Yesterday, I listed 21 reasons why you don’t want to become a seminary professor. My aim was not to tell you how bad a job I have (I love my job), but to show the excellence of pastoral ministry and how much young men lose when they try to get behind a lectern when they’ve hardly been behind a pulpit.
Tom commented that in the interests of balance, I should also give the pros of being a seminary professor. I couldn’t find 21, but what I lack in quantity, I hope I make up for in quality!
1. You will get to study and teach theology as your job! Your daily work is to prayerfully study the Scriptures and the best Christian books. Lots of people would pay to do that. And you can go deeper in your subject than most pastors who have to move on to a new batch of sermons every week. It’s especially enjoyable to teach what you are passionate about – for me, that’s Christ in the Old Testament, holistic biblical counseling, and servant-leadership.
2. You will be mentally and spiritually developed. You can sometimes wing it in a sermon. You can never wing it in a lecture – not with a class full of sharp and eager students who can smell an under-prepared lecture a mile away. Iron sharpens iron, forcing you to study hard, think hard, and write hard.
3. You will be enriched and sanctified by students from multiple nations and cultures. It’s such a blessing to have students and even pastors from all over the world in the same classroom. You realize how little you know, how little you have experienced, how little a view of God you have had. It’s so exciting to see the men God is equipping and calling to go out into all the world with the Gospel.
4. You will work with gifted and godly colleagues. The ministry is often a lonely life. There’s much more collegiality at a seminary with helpful fellow-professors just a few steps of your office. It’s so humbling to see how others’ intellectual and spiritual gifts so infinitely transcend your own.

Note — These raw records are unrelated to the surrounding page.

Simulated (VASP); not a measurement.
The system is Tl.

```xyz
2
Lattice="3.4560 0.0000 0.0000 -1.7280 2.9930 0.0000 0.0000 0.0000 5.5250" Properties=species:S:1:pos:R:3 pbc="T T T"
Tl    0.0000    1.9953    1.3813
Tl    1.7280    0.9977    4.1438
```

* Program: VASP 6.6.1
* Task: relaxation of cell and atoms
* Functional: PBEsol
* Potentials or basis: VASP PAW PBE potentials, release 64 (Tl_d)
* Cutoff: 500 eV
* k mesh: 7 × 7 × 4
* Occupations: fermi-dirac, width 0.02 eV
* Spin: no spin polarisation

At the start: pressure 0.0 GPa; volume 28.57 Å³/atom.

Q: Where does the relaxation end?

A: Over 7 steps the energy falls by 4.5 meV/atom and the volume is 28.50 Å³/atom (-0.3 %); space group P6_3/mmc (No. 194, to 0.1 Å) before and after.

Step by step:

5. You will see hopeless preachers turned into powerful preachers. In my first few years at Puritan Seminary, I frequently heard students preach their first “practice sermon” and immediately concluded, “Well this guy’s never going to fly. In fact, he won’t even get out of the hangar.” Three years later God has transformed him into a clearly called and equipped preacher of the Gospel. Being proven wrong like this is one of the greatest joys of seminary life.
6. You will be sent lots and lots of books. A publisher recently sent me five separate copies of one book. No wonder they were soon boasting of a re-print! But seriously, hardly a day goes by without someone sending you a book to review, to endorse, or to add to your library. And speaking of libraries, you will have access to thousands (in my case 70,000) of the best Christian books just a few steps away from your office.
7. You will be asked to write books. It’s usually very difficult for a pastor to get a book published. It becomes much easier when you are a professor, partly because the perceived expertise makes it more likely that people will buy your books. In fact, you will eventually have to turn down many good writing opportunities in order to focus on where you believe God has especially called you to write.
8. You will multiply your spiritual influence. A pastor can do a lot of good in his congregation. But if you train pastors, you can do a lot of good in a lot of congregations. From time to time you do hear of your teaching being passed on to bless different congregations.
9. You will meet lots of neat people. Puritan Seminary is regularly blessed with the teaching and fellowship of the best reformed teachers in the world. It’s such a privilege to get to meet these men, watch them close up, and simply listen to their wisdom at the lectern and round the dinner table. I also love meeting our donors, men and women from all walks of life, yet all sharing a passionate commitment to investing in the next generation of Gospel ministers.
10. You will gain a bigger view of God’s kingdom. When you’re a pastor you really have to focus almost all your attention on your own congregation. As a professor you get to go to lots of different churches and countries, over time this gives you a much bigger sense of God’s work in diverse peoples and places around the world.
Fair and balanced?
Many, many blessings, but I don’t want to take away from the main thrust of yesterday’s post, which is that younger men should count the cost of the great losses involved in side-stepping pastoral ministry or viewing it merely as a brief stepping-stone to so-called “higher things.”
Pastoral ministry is the “highest thing.” The professor’s position is subservient, it is a calling to serve God’s messengers, to lay down one’s life (and ego) in the great cause of preparing pastors for the awesome work of Gospel ministry.